This map appeared in Jacques Robbe's Méthode pour Apprendre Facilement la Géographie and is among the earliest known works by Nicholas de Fer. It was engraved by Jean Baptiste Liebaux and shows California as an island with an indented northern coastline. Very faint offsetting from having been folded, as issued. Burden, 604, state 3; McLaughlin, 100.

 

 

de Rossi, Giovanni G., L'America Settentrionale. Nuovamente corretta et accresciuta secondo le relationi piu moderne da Guglielmo Sansone Geografo di S.M. Christianisa….1677. Rome, 1677. 15.25 x 21.25″ (39.0 x 54.0 cm). Copperplate engraving; original outline color. State 1.  $3,750.
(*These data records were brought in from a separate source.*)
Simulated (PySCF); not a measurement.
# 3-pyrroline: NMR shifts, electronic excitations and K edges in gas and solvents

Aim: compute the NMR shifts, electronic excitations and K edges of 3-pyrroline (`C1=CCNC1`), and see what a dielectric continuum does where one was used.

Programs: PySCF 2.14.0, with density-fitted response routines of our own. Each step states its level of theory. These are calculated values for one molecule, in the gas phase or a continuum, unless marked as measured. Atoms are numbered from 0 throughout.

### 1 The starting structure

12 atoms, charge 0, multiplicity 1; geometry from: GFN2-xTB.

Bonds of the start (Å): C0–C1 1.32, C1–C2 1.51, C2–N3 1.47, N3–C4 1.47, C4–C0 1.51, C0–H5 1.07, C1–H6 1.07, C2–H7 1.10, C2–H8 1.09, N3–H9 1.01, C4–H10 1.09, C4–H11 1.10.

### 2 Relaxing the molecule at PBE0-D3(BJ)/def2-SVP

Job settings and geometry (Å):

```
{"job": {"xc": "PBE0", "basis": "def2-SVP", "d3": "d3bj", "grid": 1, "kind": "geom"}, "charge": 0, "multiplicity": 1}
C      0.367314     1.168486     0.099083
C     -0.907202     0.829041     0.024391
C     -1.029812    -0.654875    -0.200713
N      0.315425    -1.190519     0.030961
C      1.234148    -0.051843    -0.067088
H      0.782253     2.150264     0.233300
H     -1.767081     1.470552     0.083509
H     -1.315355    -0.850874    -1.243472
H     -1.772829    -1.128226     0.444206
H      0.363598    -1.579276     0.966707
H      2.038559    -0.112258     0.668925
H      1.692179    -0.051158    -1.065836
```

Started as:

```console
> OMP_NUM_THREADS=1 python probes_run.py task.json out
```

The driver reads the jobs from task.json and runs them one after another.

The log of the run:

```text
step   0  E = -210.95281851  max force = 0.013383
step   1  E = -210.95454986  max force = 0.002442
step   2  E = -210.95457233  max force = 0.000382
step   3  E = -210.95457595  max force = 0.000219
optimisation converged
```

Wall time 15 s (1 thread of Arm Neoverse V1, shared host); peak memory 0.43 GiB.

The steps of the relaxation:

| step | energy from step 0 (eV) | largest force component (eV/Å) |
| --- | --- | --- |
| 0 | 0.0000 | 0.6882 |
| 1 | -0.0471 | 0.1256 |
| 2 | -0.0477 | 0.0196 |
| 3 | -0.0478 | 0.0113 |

In 1677 de Rossi published his Mercurio Geografico, an atlas of maps taken almost entirely from the works of the Sanson family in France, whether with or without their permission is unknown. He did acknowledge G. Sanson in the map’s title, however.
California is shown as an island on the Foxe model of 1635. To the east Canada is named while New France occupies most of the northeast of the continent. The small colonies of New England, the Low Countries (the Netherlands) with New Amsterdam (the city of New York), and a large Virginia are named. One repaired tear entering the plate at the top; two small repaired worm holes inside the image, not affecting the printed area; a few worm holes in the margins; rust or glue stains in the left margin; a few smudges.

Burden, 491. McLaughlin, 65.

America Settentrionale Colle Nuoue Scoperte fin all’ Anno 1688

Coronelli, Vincenzo Maria, America Settentrionale Colle Nuoue Scoperte fin all’ Anno 1688…Venice, 1688 [1691]. 23.6 x 17.75″ (60.2 x 45.3 cm). Copperplate engraving; uncolored. The western sheet only of a two sheet map.  $9,500.

Coronelli is famed for both the incredibly beautiful globes that he produced and the fine cartography and mapmaking that went along with them. In 1683 he completed the commission for a pair of globes for King Louis XIV of France which were thirteen feet in diameter.* In 1688 he produced a three foot globe with engraved gores patterned after Louis’ globe, and, like his map of the Americas, the present map is based on those gores. Although the map is dated 1688 it was not published in the Atlante Veneto until 1691. It provided a major leap in the cartography of the day even though it contained two very glaring mistakes: that California was an island (which Coronelli questions in a legend just west of California) and that the Mississippi River was some 600 miles farther west than it actually is, almost to the Rio Grand. But for the first time he correctly depicted the Rio Grand emptying into the Gulf of Mexico and not the Gulf of California. He was the first to place a mountain range on the eastern side of California (the Sierra Nevada). A smudge of printer’s ink at the top margin, else in fine condition.

Burden, 643; McLaughlin, 103.

*For a look at this fantastic globe, see http://expositions.bnf.fr/globes/index.htm and check every link. It’s in French, but you don’t have to understand the language to appreciate the globe.

Chiquet, Jacques, L'Amerique Septentrionale qui fait partie des Indes Occidentales…. Pais Chez Chiquet, 1719. Paris, 1719. 6.4 x 8.5″ (16.3 x 21.9 cm). Copperplate engraving; original outline color.  $850.
            A charming, small map made priceless by its declaration in the lower left corner that California is one of the largest islands of the World! And it goes on to give the island’s exact dimensions. The map appears to be based on Coronelli’s with the Mississippi’s mouth near the Rio Grande. Many of the English colonies are shown on the east coast but Nouvelle Holland is still named. Damp staining in the lower margin to just outside the neat line; a few worm holes in the left margin; soiling in the margins.
McLaughlin 191.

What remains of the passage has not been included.